Contact
CoCalc Logo Icon
StoreFeaturesDocsShareSupport News AboutSign UpSign In
| Download

jupytercon proposal

Project: SMI Business
Views: 385

See https://conferences.oreilly.com/jupyter/jup-ny/public/cfp/621

Private email with kiran: https://mail.google.com/mail/u/0/#search/kedlaya/161536fb6cd8944e

Submitted: https://mail.google.com/mail/u/0/#inbox/161fcd2790dec047

Proposed title and abstract

Realtime collaboration in Jupyter notebooks using CoCalc

Description of the presentation

  1. I will spend about 15 minutes describing what CoCalc is and how it relates to Project Jupyter

  2. I will then spend 25 minutes outlining the story of how I implemented (and re-implemented, ...) realtime collaboration in CoCalc.
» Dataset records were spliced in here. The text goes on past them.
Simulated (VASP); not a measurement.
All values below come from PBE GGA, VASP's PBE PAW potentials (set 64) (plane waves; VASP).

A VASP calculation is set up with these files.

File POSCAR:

Brief overview: I will explain how CoCalc relates to the Jupyter project, then describe how I implemented realtime collaborative editing of Jupyter notebooks in CoCalc.

Here are more details on how I'll explain what CoCalc is:

I launched the Sage Notebook in 2006. It was a web application initially motivated by a talk at Sage Days 1 about a GUI for IPython. CoCalc is a continuation of this project using more modern technology. CoCalc includes a distinct full stack implementation of both the frontend and backend parts of Jupyter, built from scratch using React, Node and Kubernetes. Compatibility with Jupyter---both the published wire protocol and the general feel of UI---is a fundamental design goal.

CoCalc tackles many of the same problems as JupyterLab and JupyterHub, but with very different design constraints, motivations, and results. For example, realtime collaboration has been a core feature of CoCalc since it launched in 2013, whereas classical Jupyter does not have realtime collaboration support; on the other hand, drag and drop and a flexible plugin architecture are central features of JupyterLab, which are mostly absent in CoCalc. Another subtle difference is that in CoCalc if you close your browser while a computation is running, then open it later, all your output will be there, whereas classical Jupyter discards that output (though it displays output more quickly).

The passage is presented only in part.